Traditional, international, avant-garde, fusion, haute cuisine, Michelin stars… there’s food for all tastes and budgets in the region of Madrid. The region is especially representative of the gastronomic boom that Spain has experienced, with Michelin-starred restaurants, old establishments and classic bars coming together to put quality, tradition and innovation on the table. In addition to the excellent range of restaurants on offer, there’s a series of culinary events and
contests throughout the year. Madrid is all about trying a delicious dish in a trendy restaurant, having lunch or tea in a museum garden, enjoying tapas on one of the many squares and streets, trying new cocktails in an after-work bar or a rooftop terrace with sunset views, or nourishing the body and soul with some amazing molecular gastronomy while attending a live show. On top of this, Madrid has a wide range of local products that contribute to the success of Madrid’s cuisine. This includes its own wines (there are activities organised by wineries belonging the Protected Designation of Origin of Wines of Madrid), olives from Campo Real, aniseed from Chinchón, meat from the Guadarrama mountains (with Protected Geographical Indication), strawberries and asparagus from Aranjuez, melons from Villaconejos, vegetables from Villa del Prado, honey from the mountains, beans from Sierra Norte, sheep’s milk cheese…
If there’s one dish that is synonymous with Madrid, it’s cocido Madrileño, a kind of stew served up in three stages. It can be ordered in some of the city’s classic restaurants, although when winter arrives many more join up to serve it on the so-called Ruta del Cocido (Cocido Route), a culinary event that will delight fans of this dish.

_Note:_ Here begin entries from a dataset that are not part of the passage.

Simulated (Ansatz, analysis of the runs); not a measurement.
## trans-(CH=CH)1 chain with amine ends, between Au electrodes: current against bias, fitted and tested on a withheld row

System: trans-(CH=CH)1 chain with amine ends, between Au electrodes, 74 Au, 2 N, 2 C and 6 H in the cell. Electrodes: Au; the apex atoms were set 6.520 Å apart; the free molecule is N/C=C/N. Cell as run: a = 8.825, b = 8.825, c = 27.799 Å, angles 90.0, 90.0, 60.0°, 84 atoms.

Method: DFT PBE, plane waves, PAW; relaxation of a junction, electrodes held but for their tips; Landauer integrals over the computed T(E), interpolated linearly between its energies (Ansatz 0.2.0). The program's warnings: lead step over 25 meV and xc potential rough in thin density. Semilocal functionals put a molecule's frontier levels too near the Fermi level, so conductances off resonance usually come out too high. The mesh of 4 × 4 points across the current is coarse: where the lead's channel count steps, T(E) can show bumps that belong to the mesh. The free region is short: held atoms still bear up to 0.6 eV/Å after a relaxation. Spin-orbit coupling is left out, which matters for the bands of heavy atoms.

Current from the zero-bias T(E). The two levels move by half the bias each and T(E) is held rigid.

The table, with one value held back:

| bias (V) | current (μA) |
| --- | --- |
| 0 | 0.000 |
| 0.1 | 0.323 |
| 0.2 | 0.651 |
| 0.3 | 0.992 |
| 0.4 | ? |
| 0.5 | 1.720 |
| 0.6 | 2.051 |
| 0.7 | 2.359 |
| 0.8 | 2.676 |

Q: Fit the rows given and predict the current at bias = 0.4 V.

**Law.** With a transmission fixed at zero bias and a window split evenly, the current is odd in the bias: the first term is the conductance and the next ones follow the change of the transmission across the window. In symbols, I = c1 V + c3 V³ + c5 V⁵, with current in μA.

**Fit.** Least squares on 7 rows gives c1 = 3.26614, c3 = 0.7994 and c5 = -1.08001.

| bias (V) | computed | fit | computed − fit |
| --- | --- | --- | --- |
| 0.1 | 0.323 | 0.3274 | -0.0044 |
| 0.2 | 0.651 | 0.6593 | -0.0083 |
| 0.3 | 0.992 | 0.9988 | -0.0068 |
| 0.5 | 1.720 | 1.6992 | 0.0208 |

Just as in other Spanish cities, going for tapas in Madrid is a custom that blends tradition and innovation, as new dishes have been added to local and traditional tapas, all while remaining committed to the promise of offering food prepared with the very best ingredients. Whether it’s after work or just meeting with friends, mid-week or at the weekend, it’s always a good time to go out for tapas. In the region of Madrid, Alcalá de Henares and Chinchón are excellent for tapas. Chinchón’s Plaza Mayor (main square) is surrounded by balconies, bars and restaurants. Tapas have become so popular that almost every weekend there are tapas-themed events held in the local towns.
The traditional markets that have been turned into temples of gastronomy are an excellent option where gourmet products can be bought and tried: the Mercado de San Miguel next to Plaza Mayor, the Mercados de San Antón and San Ildefonso in the neighbourhood of Chueca, the Mercado de Moncloa and the multicultural market, el Mercado de San Fernando in Lavapiés. In addition to these markets, the Mercado de la Paz and the culinary locale Platea Madrid can be found in the neighbourhood of Salamanca. A visit to Madrid wouldn’t be complete without visiting some of these markets to try the cuisine that’s created on-site, accompanied by a good glass of wine, a beer or a cocktail. It’s a great atmosphere where you can enjoy the moment, just like the locals do!